I have seen this happen in live SERPs, once the hacked pages were removed the rankings recovered.
1. Get A List Of Hacked URLs
There are three ways to get the list of URLs that hackers have inserted into your website. Some are better than others...
a) Decrypting hackers files on your server (best method as this gets you the full list immediately)
b) Getting the list of URLs from Google Search Console (second best)
c) Using site:domain.com search operator (Use Serp Extractor)
Decrypting files on your server
Decrypting files on your server is the ONLY way you will ever get all URLs that the hackers created all at once.
DO NOT delete the hacked files before decrypting them.
The problem with all other methods is that you are now using a secondary source, such as Google search results or Google search console. Secondary sources will only give a small percentage of the total URLs and you will spend a lot of time getting the full list.
I use a guy on Fiverr who specializes in decryption. I won’t mention him here but he is easy to find and charges start from $10.
Search: “decrypt php” on Fiverr.
2. Set Hacked Pages To 410 Error Status
A 410 status code tells search engines that the page has been deleted. 410 Errors are not supported by GSC reports.

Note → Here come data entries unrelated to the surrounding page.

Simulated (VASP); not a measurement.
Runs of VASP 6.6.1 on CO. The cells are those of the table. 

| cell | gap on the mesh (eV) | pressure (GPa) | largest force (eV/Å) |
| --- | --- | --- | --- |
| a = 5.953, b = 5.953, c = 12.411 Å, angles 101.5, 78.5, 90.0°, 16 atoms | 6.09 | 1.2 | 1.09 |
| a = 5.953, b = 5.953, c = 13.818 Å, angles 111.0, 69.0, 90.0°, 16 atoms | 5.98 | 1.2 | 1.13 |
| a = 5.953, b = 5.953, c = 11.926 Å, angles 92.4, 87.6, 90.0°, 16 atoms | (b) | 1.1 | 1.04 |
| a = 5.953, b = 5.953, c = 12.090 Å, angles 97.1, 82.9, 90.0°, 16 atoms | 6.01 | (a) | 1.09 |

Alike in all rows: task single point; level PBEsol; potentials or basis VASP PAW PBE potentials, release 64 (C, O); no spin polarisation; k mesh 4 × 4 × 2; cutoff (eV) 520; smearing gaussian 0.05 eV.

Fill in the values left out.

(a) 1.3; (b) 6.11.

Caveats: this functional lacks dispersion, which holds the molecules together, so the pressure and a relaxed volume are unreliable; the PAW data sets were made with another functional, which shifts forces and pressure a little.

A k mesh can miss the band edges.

It will show as an error in GSC for reporting purposes only. Google will action this correctly on their own server.
There are two ways to create 410 errors on your WP site that I recommend. I have coded two plugins that help you do this.
You can choose either the paid or the free route at this point.
Plugin 1) IndexJet (paid)
Plugin 2) 410 Delete Pages SEO (free)
IndexJet also allows you to request Google to visit your 410 pages again in bulk and generate XML sitemaps. More on that below.
Go to the 410 Tool/section in either of the WP plugins and copy/paste your list of hacked URLs that you want to be 410 errors.
Benefits of 410 errors over 404:
With a 410 we are telling Google clearly this page has been deleted. We are saying once Google has discovered the 410, there is no need for them to come back and check again, because the page is gone. This can save crawl budget when compared to a 404.
A 404 forces Google to come back regularly to check if your page is now back online. This is not something you want if you have thousands of hacked pages that Google needs to check 404’s on.
4. Create a Sitemap Of The Hacked URLs
Inside the IndexJet plugin you can directly create a sitemap.xml that includes all hacked pages, which you have now set to 410. This is important because we want Google to visit all these pages to discover our new 410 deleted status.
If you do not have IndexJet, the workaround is to use this Google sheet (make a copy) that I created to generate an XML sitemap from a list of URLs that you can copy and paste. You would then need to manually upload this XML sitemap to your server. The last step is to submit your sitemap to Google via GSC.
5. Submit Sitemap To Google Search Console
Copy and paste your sitemap URL into Google Search Console
6. Get Google To Discover The New Status (410) Of Your Hacked URLs
We have submitted a sitemap to Google, but this is not enough. Hackers have likely also hijacked your GSC and submitted their own sitemap previously to get the hacked pages indexed.
Google is reluctant to visit these hacked pages again because they are of low quality.
So how do we force Googlebot to come back as soon as possible to look at these hacked pages, in order to make Google realise that they are now 410 - deleted/gone?
The solution is IndexJet’s integration with three indexing services:
Via these services you can request Google to come discover your pages, IN ONE CLICK, directly from your WP dashboard.
At this point you need to bring your own API key. We might offer plans later that includes X amounts of Indexing credits per month/year.
An alternative for SEO's who are not IndexJet users would be to Google search console and submit hacked pages for indexing manually.
7. Monitor Googlebot While It Crawls Your URLs
We want to know when Google has discovered your 410 status codes.
At this point Google is aware that you have deleted the hacked pages from your server and can start to reprocess the signals (such as topical relevance of your website and internal link signals).
You can use the "Crawl Optimizer" section in IndexJet to monitor URLs that have been visited by Googlebot (this section is currently being worked on and will be released on 12th Jan 2021.)
An alternative to using IndexJet would be to look at your server logs. A tool such as Screaming Frog Log File Analyser would be needed in this case.
I hope the article has helped you to map out a way that you can clean up hacked pages in a straight forward fashion. Free and Paid tools were provided alike.
My goal is to help SEO's and WordPress uers make their workflows easier. Cleaning up a hacked website can be a real headache!